Schneider National SNDR has performed disappointingly so far this year due to headwinds like high costs. The stock has declined 3.7% against the industry’s 12% growth.
YTD Price Performance
Let’s delve into the factors that led to the disappointing price performance.
Schneider National’s First to Final Mile (FTFM) business has struggled lately, incurring significant operating losses. Consequently, the operating ratio (operating expenses as a % of revenues) of its truckload segment — a key revenue generating segment of the company — was hurt significantly.
Even in first-quarter 2019, income from operations at the truckload segment declined almost 50% primarily owing to FTFM's operating losses. Continued lackluster performance of the FTFM operation is likely to hurt the company's growth prospects.
High operating expenses incurred by the company are added concerns. In 2018, operating expenses increased 12% on a year-over-year basis. The increase from 2016 level is 22.5%. Operating expenses increased in first-quarter 2019 as well. Increasing purchased transportation costs have been the highest contributor to rising operating expenses.
At the company’s Logistics unit, higher brokerage volumes have pushed up purchased transportation costs. Increased driver wages have resulted in increase in salaries, wages and benefits. We expect the factors to be prevalent in the remainder of 2019 as well, thereby bumping up operating expenses. This, in turn, might limit bottom-line growth.

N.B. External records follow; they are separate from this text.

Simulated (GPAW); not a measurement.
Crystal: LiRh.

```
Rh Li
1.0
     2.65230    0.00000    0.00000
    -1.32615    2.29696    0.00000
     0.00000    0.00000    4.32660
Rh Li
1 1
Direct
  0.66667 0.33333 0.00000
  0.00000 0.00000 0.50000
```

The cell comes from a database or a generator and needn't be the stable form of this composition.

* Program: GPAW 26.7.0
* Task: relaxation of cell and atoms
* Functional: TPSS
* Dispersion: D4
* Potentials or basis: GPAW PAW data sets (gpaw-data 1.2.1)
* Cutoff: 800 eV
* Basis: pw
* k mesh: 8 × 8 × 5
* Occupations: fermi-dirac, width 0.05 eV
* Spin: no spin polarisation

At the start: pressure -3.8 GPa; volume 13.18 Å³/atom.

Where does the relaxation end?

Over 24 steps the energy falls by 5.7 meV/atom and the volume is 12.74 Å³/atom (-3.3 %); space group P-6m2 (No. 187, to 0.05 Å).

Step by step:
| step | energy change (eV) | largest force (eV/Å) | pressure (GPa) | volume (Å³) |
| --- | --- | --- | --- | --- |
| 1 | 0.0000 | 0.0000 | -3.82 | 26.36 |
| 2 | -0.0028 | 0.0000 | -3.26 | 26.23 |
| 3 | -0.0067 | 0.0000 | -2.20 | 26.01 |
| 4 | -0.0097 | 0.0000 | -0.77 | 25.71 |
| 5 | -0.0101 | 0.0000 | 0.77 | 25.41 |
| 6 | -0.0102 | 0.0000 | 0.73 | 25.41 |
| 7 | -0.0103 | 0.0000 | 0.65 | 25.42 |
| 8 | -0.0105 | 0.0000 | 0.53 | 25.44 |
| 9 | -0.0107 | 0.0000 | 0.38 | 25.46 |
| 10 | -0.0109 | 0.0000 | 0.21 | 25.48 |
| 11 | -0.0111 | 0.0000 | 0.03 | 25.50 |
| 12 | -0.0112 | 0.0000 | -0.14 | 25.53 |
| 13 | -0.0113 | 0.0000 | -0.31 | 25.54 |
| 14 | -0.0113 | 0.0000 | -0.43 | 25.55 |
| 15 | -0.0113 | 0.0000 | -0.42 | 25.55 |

Additionally, we are disappointed by this Zacks Rank #5 (Strong Sell) company's decision to trim its current-year earnings guidance. The company expects earnings per share of $1.50-$1.60 for 2019, lower than the previous projection of $1.65-$1.75. The fact that the Zacks Consensus Estimate for current-quarter earnings has been revised 9.4% downward over the past 60 days highlights the negative sentiment surrounding the stock.
Stocks to Consider
Better-ranked stocks worth considering in the broader Transportation sector are Fly Leasing Limited FLY, Trinity Industries TRN and SkyWest SKYW. While Fly Leasing sports a Zacks Rank #1 (Strong Buy), Trinity and SkyWest carry a Zacks Rank #2 (Buy). You can see the complete list of today’s Zacks #1 Rank stocks here.
Fly Leasing and Trinity flaunt an encouraging earnings surprise history. While Fly Leasing outperformed the Zacks Consensus Estimate in each of the trailing four quarters, Trinity surpassed estimates in three of the preceding four quarters. Meanwhile, shares of SkyWest have surged more than 34% so far this year.